Capital Budgeting: Long Range Planning

The capital budget intends to forecast where the business is going in the future and to make determinations on what will be needed to support the firm's plans to get there. Read this chapter to gain a better understanding of the decisions that are required to conduct long-range planning.

Project selection: A general view

Making capital-budgeting decisions involves analyzing cash inflows and outflows. This section shows you how to calculate the benefits and costs used in capital-budgeting decisions. Because money has a time value, these benefits and costs are adjusted for time under the last two methods covered in the chapter.

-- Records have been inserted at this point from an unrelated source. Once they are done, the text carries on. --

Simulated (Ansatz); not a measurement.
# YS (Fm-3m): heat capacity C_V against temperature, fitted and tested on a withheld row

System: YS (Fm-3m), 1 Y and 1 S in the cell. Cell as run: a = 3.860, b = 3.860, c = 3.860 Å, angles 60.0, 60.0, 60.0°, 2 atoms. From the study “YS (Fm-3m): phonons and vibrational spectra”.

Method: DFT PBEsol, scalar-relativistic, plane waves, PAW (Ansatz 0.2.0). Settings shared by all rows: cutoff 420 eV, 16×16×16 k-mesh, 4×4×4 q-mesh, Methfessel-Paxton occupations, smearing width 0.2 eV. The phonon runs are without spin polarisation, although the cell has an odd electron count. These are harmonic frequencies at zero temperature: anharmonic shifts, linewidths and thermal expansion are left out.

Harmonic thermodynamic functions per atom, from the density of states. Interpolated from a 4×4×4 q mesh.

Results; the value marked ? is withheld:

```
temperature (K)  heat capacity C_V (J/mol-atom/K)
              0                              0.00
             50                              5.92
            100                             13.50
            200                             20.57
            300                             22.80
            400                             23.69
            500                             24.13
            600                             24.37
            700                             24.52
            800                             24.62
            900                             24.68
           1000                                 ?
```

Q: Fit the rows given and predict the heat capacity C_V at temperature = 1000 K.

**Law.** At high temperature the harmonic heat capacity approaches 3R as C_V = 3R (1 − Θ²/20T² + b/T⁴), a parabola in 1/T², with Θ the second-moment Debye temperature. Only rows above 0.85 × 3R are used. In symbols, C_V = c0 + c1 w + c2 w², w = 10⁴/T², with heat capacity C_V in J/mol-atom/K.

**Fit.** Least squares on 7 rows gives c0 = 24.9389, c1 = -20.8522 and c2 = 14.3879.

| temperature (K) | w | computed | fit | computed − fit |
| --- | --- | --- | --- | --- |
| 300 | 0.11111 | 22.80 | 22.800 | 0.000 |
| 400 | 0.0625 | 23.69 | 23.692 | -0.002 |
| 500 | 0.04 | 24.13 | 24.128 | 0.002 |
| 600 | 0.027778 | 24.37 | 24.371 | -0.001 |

Money received today is worth more than the same amount of money received at a future date, such as a year from now. This principle is known as the time value of money. Money has time value because of investment opportunities, not because of inflation. For example, USD 100 today is worth more than USD 100 to be received one year from today because the USD 100 received today, once invested, grows to some amount greater than USD 100 in one year. Future value and present value concepts are extremely important in assessing the desirability of long-term investments (capital budgeting). If you need to review these concepts, refer back to the appendix to Chapter 15, which covers these concepts.

The net cash inflow (as used in capital budgeting) is the net cash benefit expected from a project in a period.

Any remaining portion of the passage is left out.